David Aimone


David resides in Saratoga Springs, NY

As a musician and coming from a musical and creative family, I look to make artistic images though photography.

I love to work with natural light, to find the beauty in subjects from people to landscapes.  I am not a huge fan of strobe or studio lights, but I do use them on occasion.  Using old lenses, various types of film, and exploring image production through techniques from digital manipulation through digital negatives to handcrafted prints are all part of my repertoire.

As far as beauty is concerned, it can be found in the subject itself, the lighting which renders the subject, the textures in the images, or the patterns that make up the image.  One of my main goals is to portray a subject or a theme in a way that is not common or expected, through those aspects of beauty listed above.  When working with people, I try to draw upon their individuality and their inner essence and establish a deeper working relationship.  Here my goal is to photograph the subject for it’s inherent traits or beauty, as opposed to layering what society expects to see in the individual though advertising, selling, stereotypes, etc.

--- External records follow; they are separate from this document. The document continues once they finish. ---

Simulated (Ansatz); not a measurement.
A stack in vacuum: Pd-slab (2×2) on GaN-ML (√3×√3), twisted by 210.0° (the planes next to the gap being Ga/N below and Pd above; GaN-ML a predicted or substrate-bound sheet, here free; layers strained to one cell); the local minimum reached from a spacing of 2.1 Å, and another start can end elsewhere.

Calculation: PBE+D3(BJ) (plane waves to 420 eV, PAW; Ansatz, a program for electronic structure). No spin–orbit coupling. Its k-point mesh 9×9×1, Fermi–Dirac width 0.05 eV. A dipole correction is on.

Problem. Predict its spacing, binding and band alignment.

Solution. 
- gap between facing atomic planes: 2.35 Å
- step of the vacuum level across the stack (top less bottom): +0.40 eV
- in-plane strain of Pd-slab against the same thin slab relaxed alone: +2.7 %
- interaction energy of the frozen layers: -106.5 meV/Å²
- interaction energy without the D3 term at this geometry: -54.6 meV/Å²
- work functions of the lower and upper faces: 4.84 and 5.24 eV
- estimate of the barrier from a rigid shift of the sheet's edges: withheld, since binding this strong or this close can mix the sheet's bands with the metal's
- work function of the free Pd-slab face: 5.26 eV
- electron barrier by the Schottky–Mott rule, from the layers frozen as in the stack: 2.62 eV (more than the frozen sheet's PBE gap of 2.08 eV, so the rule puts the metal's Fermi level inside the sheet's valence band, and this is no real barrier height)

The blending of old and new, as well as traditional photography and other artforms, is something I am also very interested in.  This began with shooting and developing film, continued with large format and the use of old, sometimes “imperfect” lenses (by modern standards).  I am attracted to soft focus images and pictorialism.  Pinhole and zoneplate cameras continued taking me in this direction, and now using alternative methods of printing on handcoated paper is another recent way for me to create images that are handmade, unique and expressive.  In the future I plan to sometimes combine these traditional and modern techniques with other visual arts, such as coloring, toning, painting and collage.


My works combine and synthesize modern photographic technology with very traditional tools and techniques to achieve a very personal and contemporary synthesis. I am intrigued with the expressive potential of this merger, which offers a broad range of avenues to “re-present” (rather than document) forms in the visible world.

I am now exploring “alternative” (very traditional) methods of printing using the large format negatives.  These include platinum/palladium prints and Van Dyke prints on a variety of hand-coated papers.  These prints are fascinating, blending the origins of photography with contemporary techniques, and blurring the lines between photography and other two-dimensional art forms.

Focusing on film and hand-made prints, I continue to explore new methods of creating images that present my subjects in new and captivating ways. The end products stand as images to sense and experience rather than narratives to be understood.